Photography by LeVern A. Danley III www.LeVernDanley.com

Mentorship to some appears to be that of a status symbol or luxury, while to others might be the requisite bridge from boyhood into manhood. Mentorship, as experienced between men, however, can be an entanglement as they navigate their sense of self against the cultural current that is masculinity.

Very often, the interaction takes on a transactional nature as one looks to see what benefit the other can provide. Without set expectations around the choreography of the exchange, it’s very easy to fall into the denial of self, or feelings of rejection by the mentee.

1. Compassionate Mentorship

This looks like a genuine acknowledgment of the mentee, where they are in life, and the expression of a desire to help get them from point A to point B. It’s the difference between task-based mentoring (i.e. being assigned a mentor/mentee) and purposeful mentoring (i.e. seeking out a mentor/mentee).

In acknowledging that, you as the mentor have a vested interest in your mentee’s development, you are saying to the mentee that “I’m here, I see you, and I want you to succeed.”

2. Consistency

Some mentors get hooked up with a mentee and say, “Here’s my number. If you ever need anything don’t be afraid to reach out”, leaving the mentee to wonder what exactly they should be reaching out for.

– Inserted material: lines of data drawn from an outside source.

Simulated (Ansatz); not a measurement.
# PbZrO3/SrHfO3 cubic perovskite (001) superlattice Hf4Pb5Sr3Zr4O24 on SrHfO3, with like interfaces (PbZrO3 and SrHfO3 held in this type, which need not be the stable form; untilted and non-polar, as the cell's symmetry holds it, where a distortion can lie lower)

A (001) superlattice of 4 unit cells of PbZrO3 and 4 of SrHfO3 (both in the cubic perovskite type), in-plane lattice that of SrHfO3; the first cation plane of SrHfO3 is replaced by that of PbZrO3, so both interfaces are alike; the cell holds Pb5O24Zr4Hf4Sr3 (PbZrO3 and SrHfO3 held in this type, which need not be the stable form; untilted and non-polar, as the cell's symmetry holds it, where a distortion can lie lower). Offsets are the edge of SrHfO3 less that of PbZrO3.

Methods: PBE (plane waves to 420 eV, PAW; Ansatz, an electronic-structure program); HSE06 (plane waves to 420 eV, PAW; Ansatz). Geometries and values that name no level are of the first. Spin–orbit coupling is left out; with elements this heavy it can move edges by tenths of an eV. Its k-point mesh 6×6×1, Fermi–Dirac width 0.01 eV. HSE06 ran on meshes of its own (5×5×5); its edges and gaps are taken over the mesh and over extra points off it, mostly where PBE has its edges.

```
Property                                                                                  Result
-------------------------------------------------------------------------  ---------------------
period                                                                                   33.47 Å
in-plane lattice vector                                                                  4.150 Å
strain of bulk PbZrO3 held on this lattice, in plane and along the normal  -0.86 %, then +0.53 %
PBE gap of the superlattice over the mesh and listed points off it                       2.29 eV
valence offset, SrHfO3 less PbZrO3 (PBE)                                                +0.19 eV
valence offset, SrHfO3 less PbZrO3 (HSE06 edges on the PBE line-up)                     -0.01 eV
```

This creates a stalemate and may indicate disinterest to the mentee or give the impression that the mentor is too busy for trivial thoughts or experiences. The burden, however, shouldn’t fall solely on the mentor to establish points of contact. The mentee should feel empowered to look for pockets of availability where there can be regular contact.

For a successful mentorship interaction to occur, establishing consistency in contact (with room built in for flexibility of course) is key. It says I’m committed to this interaction and to aid in your growth. Consistency can look different for different people. It might be once monthly or quarterly, or it might be once weekly or even yearly. That time should be blocked off and dedicated time to making sure the interaction is had.

3. Establish Expectations

This goes hand in hand with establishing consistency in contact. The mentor may be none the wiser of why or even how to help the mentee, inversely the mentee may have no idea what to expect in terms of attention and support of the mentor.

It’s important to be clear what is sought after, and the reasoning behind it. Maybe the mentee wants to be prepared for a higher level of status in an organization or wants to learn a particular skill set. Maybe the mentee wants someone to bounce thoughts off of from time to time for advice or reflection. Maybe the mentor just wants to make a difference in someone’s life because someone did or did not do it for them.

It’s important to be clear of each other’s expectations so that no one is left feeling disappointed or let down.

4. Create a List of Deal Breakers

The flip side to the establishment of expectations is also clearly defining boundaries and deal-breakers. What things won’t you tolerate or are off-limits in the interaction.

Perhaps Sunday is the day you spend with family and so no calls are made/accepted on a Sunday. Perhaps there are only certain hours you’d like to allocate towards your mentoring commitment. Maybe there are certain topics you’d rather not discuss or advise on.

The establishment of boundaries keeps the relationship in a controlled space, while also making sure that no unspoken boundaries are crossed. Being upfront about these boundaries eliminates the distraction of negative feelings or emotions and allows the mentor/mentee to focus on whatever the predetermined goal was.

5. Pay it Forward

Paying it forward is essentially a rinse and repeat process combined with the full circle of the student becoming the teacher. The mentee gets to take the best of their experience being mentored and provide that same framework and structure for another hence, multiplying the impact of the previous mentor’s work.

The mentor also gets to walk away with a feeling of accomplishment through the lens of their mentee’s accomplishment and gets to take the collection of experiences and lessons learned in that mentorship interaction and bring it to any future mentoring interaction moving forward; creating a continuous learning environment for the mentor.

By incorporating these guidelines into your mentoring practice, you will no doubt have a more structured and fruitful mentorship relationship whether you are acting as a mentor, mentee, or both.

Mentorship happens around us every day whether we give it the official title or not. It’s important that we follow the golden rule of mentoring and that is always “Find a mentor, be a mentor”.